JARVIS - A Simple Voice Control

JARVIS Basics and Setup

I think everyone knows J.A.R.V.I.S. (Just A Rather Very Intelligent System) , the very cool artificial intelligence from the iron-man movies. This JARVIS is of course not as cool and intelligent as the version from the movies, it is a relative simple prototype for a simple command control by speech recognition which is based on a pre-trained artificial neural network. The neural network can be downloaded for free from "Deepspeech". JARVIS is able to recognize and respond to spoken commands in real time, the commands and the corresponding actions and text responses are stored in a JSON file.

The implementation is done in Python. Thus, JARVIS can be run on any system for which a python environment is available, i.e. on normal computers and additionally on a variety of single - board computers, such as the Raspberry Pi.

Two main components are necessary for real time speech recognition: "PyAudio" and "Deeepspeech".

Installing PyAudio and DeepSpeech

PyAudio provides Python bindings for PortAudio v19, the cross-platform audio I/O library. With PyAudio, you can easily use Python to play and record audio on a variety of platforms, such as GNU/Linux, Microsoft Windows, and Apple macOS. PyAudio is distributed under the MIT License. Use

python -m pip install pyaudio

to install pyAudio. This installs the precompiled PyAudio library with PortAudio v19 19.7.0 included. The library is compiled with support for Windows MME API, DirectSound, WASAPI, and WDM-KS.

DeepSpeech is an open source Speech-To-Text engine, using a model trained by machine learning techniques based on Baidu’s Deep Speech research paper. Project DeepSpeech uses Google’s TensorFlow. Use

# Install DeepSpeech
pip3 install deepspeech

# Download pre-trained English model files
curl -LO https://github.com/mozilla/DeepSpeech/releases/download/v0.9.3/deepspeech-0.9.3-models.pbmm

to install DeepSpeech.

Basic structure of the Program

The main class is called JARVIS. In the Init method the language model is loaded, pyaudio is initialized and an audio input device (microphone) is searched for.

class JARVIS:
    def __init__(self):
        self.model = deepspeech.Model("deepspeech-0.9.3-models.pbmm")
        self.model.setBeamWidth(512)
        # direct audio processing
        self.audio = pyaudio.PyAudio()
        self.index, name = self.findAudioDevice(self.audio, 'pulse')
        print("selected audio device : ", name)

The "findAudioDevice" method searches for all microphones on the system.

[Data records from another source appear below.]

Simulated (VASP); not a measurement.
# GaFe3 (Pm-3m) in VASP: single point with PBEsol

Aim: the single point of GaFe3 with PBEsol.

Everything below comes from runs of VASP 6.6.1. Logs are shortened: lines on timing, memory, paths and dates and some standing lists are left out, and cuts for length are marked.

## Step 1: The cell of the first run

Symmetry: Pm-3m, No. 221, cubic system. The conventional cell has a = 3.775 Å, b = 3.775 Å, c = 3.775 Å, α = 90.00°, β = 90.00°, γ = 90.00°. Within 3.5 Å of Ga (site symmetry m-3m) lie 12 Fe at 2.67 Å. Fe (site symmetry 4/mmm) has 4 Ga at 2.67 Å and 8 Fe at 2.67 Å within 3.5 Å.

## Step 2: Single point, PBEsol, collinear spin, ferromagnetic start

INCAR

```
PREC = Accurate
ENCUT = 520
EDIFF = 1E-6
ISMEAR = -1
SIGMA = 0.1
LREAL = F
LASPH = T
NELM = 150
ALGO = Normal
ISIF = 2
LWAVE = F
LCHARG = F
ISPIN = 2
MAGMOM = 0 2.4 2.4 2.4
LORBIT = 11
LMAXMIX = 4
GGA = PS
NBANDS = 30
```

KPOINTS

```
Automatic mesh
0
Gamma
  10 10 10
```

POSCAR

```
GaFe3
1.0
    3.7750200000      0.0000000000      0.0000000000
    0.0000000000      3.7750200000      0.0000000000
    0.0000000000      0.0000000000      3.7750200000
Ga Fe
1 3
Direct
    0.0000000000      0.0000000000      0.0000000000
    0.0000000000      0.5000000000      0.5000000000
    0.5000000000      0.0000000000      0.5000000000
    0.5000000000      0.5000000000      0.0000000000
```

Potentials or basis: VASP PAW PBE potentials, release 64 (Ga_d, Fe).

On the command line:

def findAudioDevice(self, pyaudio, device_name):
        ''' find specific device or return default input device'''
        default = pyaudio.get_default_input_device_info()
        for i in range(pyaudio.get_device_count()):
            name = pyaudio.get_device_info_by_index(i)['name']
            if name == device_name:
                return (i, name)
        return (default['index'], default['name'])

The "waitForCommand" method is the core of the system. This method starts an audio stream via PyAudio. The stream is then directly converted to text with the Deepspeech method "intermediateDecode"() and then printed to the console. As soon as the command "stop" is recognized, the method is terminated.

def waitForCommand(self):
        # important: create new queue to make sure it is empty
        self.buffer_queue = SimpleQueue()
        self.stream = self.model.createStream()
        buffer_size = self.model.sampleRate()
        self.audio_stream = self.audio.open(rate=self.model.sampleRate(),
                                  channels=1,
                                  format=self.audio.get_format_from_width(2, unsigned=False),
                                  input_device_index=self.index,
                                  input=True,
                                  frames_per_buffer=buffer_size,
                                  stream_callback=self.audio_callback)

        while self.audio_stream.is_active():
            self.stream.feedAudioContent(self.buffer_queue.get())
            text = self.stream.intermediateDecode()
            print(">>" , text)
            if text.find('stop') >= 0:
                break
        self.stream.finishStream()
        self.audio_stream.close()
    
        # callback for new data in the audio stream
    def audio_callback(self, in_data, frame_count, time_info, status_flags):
        self.buffer_queue.put(np.frombuffer(in_data, dtype='int16'))
        return (None, pyaudio.paContinue)

Now JARVIS just needs to be instantiated and is ready for a first test.